Saint Charbel

Saint Charbel was a Maronite Catholic priest, monk, and hermit who lived in 19th Century Lebanon and was beatified by Pope Paul VI in 1965.

A Lebonese Maronite, St Charbel is known for both his holiness and his ability to unite Christians, Muslims and Druze.

Youssef Makhlouf was born in the year 1828 in the mountainous village of Bekaa’kafra – said to be the highest village in Lebanon. It was an arena of conflict between the Ottomans and the Egyptian army at the time. The resources of the land were pillaged, homes were confiscated and villagers taken way for forced labour. At a very young age, Youssef himself experienced the loss of his father who died while returning from Corvée in the Turkish forces – an unpaid, forced labour.

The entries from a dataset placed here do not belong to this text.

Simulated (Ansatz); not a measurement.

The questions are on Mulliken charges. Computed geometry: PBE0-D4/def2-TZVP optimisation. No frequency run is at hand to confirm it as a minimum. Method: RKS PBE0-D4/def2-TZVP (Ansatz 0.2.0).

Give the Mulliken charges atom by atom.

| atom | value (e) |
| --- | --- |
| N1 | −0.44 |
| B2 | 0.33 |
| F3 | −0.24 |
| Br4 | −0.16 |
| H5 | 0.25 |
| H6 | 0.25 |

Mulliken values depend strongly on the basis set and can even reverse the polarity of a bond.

At the age of 23, Youssef joined the Lebanese Maronite Order, entering first the monastery of Our Lady of Mayfouq, followed by the monastery of Saint Maroun, Annaya. He took the name Charbel, and after professing his vows, he continued his studies in the monastery of Kfifan. He was ordained a priest in 1859.  

A year later, while Father Charbel was a monk in the monastery of Saint Maroun, Annaya, Mount Lebanon was experiencing deadly civil war. This affair led to the martyrdom of forty monks from the Lebanese Maronite Order. Despite the death of his brother monks, Father Charbel remained persistent in his prayers, in his devotion to his vows and in his spiritual growth. This led him to enter the hermitage in the year 1875. 

In the last quarter of the nineteenth century, while Father Charbel was living in the hermitage, Mount Lebanon experienced the worst crisis in the 19th century. Unable to compete with Chinese silk which flooded the European market at the time, the Lebanese economy was hit with what was known as the ‘Silk Crisis’, forcing thousands of families to emigrate to Americas. Among those who emigrated to Mexico were Saint Charbel’s brothers. Yet again, the hermit Father Charbel was faced with the pain of losing his family and loved ones.

On 16 December 1898, while celebrating Holy Mass, Father Charbel was struck with hemiplegia. He spent the next eight days in excruciating pain. His only weapon was prayer,  and he persisted in his prayers until he died on the night of Christmas Eve of that same year.

Saint Charbel was buried in the monastery’s burial grounds, but there were few who attended his burial due to the absence of the monks who had gone to the funeral of the Maronite Patriarch Youhanna Al-Hajj.


By Fr Fadi Kmeid OLM

Today, we are encountering times of great change in our societies, and even more so from a religious aspect. Today, and for many, it is difficult to find God. Societies no longer depend on the will of Our Father, but on fate and destiny. The world is not as we knew it, and once more we find ourselves longing for that glorious time that was the time of the Saints. We fall victim to that state of yearning and nostalgia whenever our memories recall decisions of the past which, though may not have been without their flaws, still leave us with the marks of great and joyful experiences. 

The current changes in our society have fittingly driven me to find out more about that time, especially the historical, social, and political conditions in which Saint Charbel lived and was sanctified, so that maybe we can benefit from the past in order to understand the present. 

Saint Charbel is one of those brilliant pages in the history of our Maronite faith, church and our homeland, Lebanon. He lived seventy years of ongoing problems and struggles on this earth and was an example of commitment and stability in God. He never once went astray from his monastic vows. He did not lose his hope in God the Father, the Son, and the Holy Spirit, and thus he reached in his lifetime the height of Christian life and unity with God.  

Charbel’s message to us, today, is not only a message of trust in a God who defeated sin, the devil and death, but also a message of holiness, and of hope in our Lord God Jesus Christ who says: “Come to me, all who labor and are heavy laden, and I will give you rest” (Mt. 11:28).  

No matter how much  time has passed and regardless of how much it has changed, the time of the Saints is here, today, just as it was yesterday.